I haven’t seen him since Greendale because I can’t afford to see him anymore.
I know, we were lucky because we got in because that Chrome Dreams show was at the Schnitz and it was like $250 or something crazy for the tickets. But, it was amazing.
Well, there is a video of Neil Young saying, “Fuck the fans” on the Archives thing. I’ve seen it. How do you feel about that as a musician?
I think it’s a fine line. I think Neil wouldn’t be as great as he is if he took things into consideration besides doing what he thinks is right for him. He’s left a lot of people in the dust. He’s done a lot of that where he gets a feeling it seems, he knows what direction he needs to go in and sometimes it leaves people behind and it probably leaves people upset but he wouldn’t be Neil Young if he was overly concerned about what anybody else thought.
It’s interesting that Geffen sued him for not sounding like Neil Young.
Go back and listen to those records. They are all Neil. Just because he wasn’t remaking his popular records, but he never did that really.
Well, there is Harvest Moon.
Yeah, he made Harvest Moon, which I actually think is slightly overrated for a Neil record. I really love all the songs on it, but I really don’t like the production all that much. It’s got a lot of great songs on it.
I think it’s more uniformly great than Harvest. There are a few songs on Harvest I really don’t like.

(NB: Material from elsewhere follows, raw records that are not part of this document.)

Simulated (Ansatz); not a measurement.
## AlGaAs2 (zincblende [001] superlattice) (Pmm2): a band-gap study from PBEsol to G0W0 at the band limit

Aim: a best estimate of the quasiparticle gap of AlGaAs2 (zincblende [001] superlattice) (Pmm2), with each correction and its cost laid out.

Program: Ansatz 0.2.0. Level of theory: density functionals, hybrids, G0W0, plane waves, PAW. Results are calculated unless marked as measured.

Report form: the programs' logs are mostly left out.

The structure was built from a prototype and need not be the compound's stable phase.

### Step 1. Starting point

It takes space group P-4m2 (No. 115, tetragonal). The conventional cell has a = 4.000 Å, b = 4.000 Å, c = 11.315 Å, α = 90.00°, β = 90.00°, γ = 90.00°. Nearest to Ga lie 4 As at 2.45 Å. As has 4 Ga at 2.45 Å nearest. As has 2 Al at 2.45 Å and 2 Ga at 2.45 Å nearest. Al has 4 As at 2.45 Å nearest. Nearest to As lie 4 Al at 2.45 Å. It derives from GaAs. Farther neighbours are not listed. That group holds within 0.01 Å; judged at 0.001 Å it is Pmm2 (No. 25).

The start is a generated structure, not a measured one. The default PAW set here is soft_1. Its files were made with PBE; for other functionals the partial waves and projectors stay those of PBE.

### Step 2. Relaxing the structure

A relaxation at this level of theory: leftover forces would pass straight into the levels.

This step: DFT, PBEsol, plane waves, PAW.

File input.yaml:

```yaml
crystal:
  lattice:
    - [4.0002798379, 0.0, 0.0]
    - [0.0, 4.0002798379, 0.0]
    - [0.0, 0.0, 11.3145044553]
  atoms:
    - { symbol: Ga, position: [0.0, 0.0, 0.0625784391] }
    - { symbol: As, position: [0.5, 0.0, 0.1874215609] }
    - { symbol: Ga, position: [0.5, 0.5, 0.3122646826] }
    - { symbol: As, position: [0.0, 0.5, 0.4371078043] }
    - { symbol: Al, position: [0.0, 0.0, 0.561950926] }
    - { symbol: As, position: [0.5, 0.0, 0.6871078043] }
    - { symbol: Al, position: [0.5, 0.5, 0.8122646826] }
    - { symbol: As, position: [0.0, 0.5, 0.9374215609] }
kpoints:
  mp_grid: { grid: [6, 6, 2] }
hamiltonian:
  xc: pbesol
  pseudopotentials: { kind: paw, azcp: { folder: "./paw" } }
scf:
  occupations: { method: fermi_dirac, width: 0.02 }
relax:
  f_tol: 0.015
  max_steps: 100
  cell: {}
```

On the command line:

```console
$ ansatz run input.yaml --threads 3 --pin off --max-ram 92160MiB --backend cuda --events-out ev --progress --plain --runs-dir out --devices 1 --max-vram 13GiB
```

Like what? “There’s a World?”
Yeah, that is one of my least favorite Neil Young songs.
That’s a weird one. That’s an anomaly in Neil’s canon, for sure. That’s a very strange song for him. It doesn’t sound like anything else he’s ever done.
So, can we expect an encore where you guys bust out some of Neil’s hits at your show?
I doubt it. We’ll see. It’s probably not out of the question as we do know some other songs.
I challenge you to do “Broken Arrow.” I saw Wilco do it. I think you were there at that show.
Yeah, “Broken Arrow” is amazing. I’ve played it by myself before. I used to know how to play to it. But yeah, that was so amazing when Wilco actually played it and did all the in-between stuff. That was crazy! That was so cool. But yeah, that’s a good idea. We should try to come up with some kind of encore thing. Usually when we play the three albums it’s enough for everybody, especially last time when Ragged Glory was the last record. It’s a very lengthy album.
The last song is long, isn’t it?
There are three or four 10 minute songs on that record. That is a typically weird Neil thing too with Ragged Glory. That record came out in like ’92? The first two songs on there I saw him play in a bar in 1975. Then he puts them as the first two songs on a record 17 years later (laughs). He just knows when it’s time, I guess.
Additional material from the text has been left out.